Education news and notes from Tampa Bay and Florida

Evolution optional at Florida Virtual School?

The state-funded Florida Virtual School has gotten tons of positive ink. It’s innovative and cost effective. But is it also becoming a refuge for parents who don’t want their kids learning about evolution in traditional public schools? Maybe so, according to this May 20 article in the right-wing WorldNetDaily, which surfaced for mainstream consumption on the Florida Citizens for Science blog.

The article highlights the concerns of Christian parents in Palm Bay who say FVS teachers allow their daughter, who is home schooled, to opt out of assignments that conflict with their Christian beliefs. They cite an assignment in a marine science class in which the girl was supposed to create a marine life form (imaginary, we assume) that would evolve and adapt to its environment over time – an assignment in line with Florida’s new science standards.
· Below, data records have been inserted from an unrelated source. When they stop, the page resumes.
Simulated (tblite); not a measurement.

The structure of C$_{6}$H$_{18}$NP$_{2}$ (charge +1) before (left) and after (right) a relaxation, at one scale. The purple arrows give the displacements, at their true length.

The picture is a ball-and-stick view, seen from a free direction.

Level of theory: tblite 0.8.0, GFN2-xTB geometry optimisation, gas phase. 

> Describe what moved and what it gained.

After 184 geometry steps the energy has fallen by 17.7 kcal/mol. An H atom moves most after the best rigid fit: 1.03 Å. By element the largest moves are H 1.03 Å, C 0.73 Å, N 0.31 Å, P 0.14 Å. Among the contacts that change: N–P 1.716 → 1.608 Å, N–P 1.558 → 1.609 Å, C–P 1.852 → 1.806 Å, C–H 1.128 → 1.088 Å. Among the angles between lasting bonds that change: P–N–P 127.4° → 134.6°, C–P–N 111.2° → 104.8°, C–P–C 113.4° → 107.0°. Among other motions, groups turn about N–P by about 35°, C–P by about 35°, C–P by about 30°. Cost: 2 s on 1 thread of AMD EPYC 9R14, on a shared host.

“I spoke to the teacher and told her we don’t believe in evolution. We believe in creation,” said the girl’s mother, according to the article. “I told her my daughter was going to do this assignment in terms of creationism, which she did. The teacher had no problem with it, and she got an A.”

The story raises questions. But it’s Memorial Day, so we can’t immediately get answers. We’re assuming non-home-schooled FVS students would NOT be allowed to opt out of evolution-related assignments in science classes, right? Are FVS rules different for home-schooled kids? Should they be?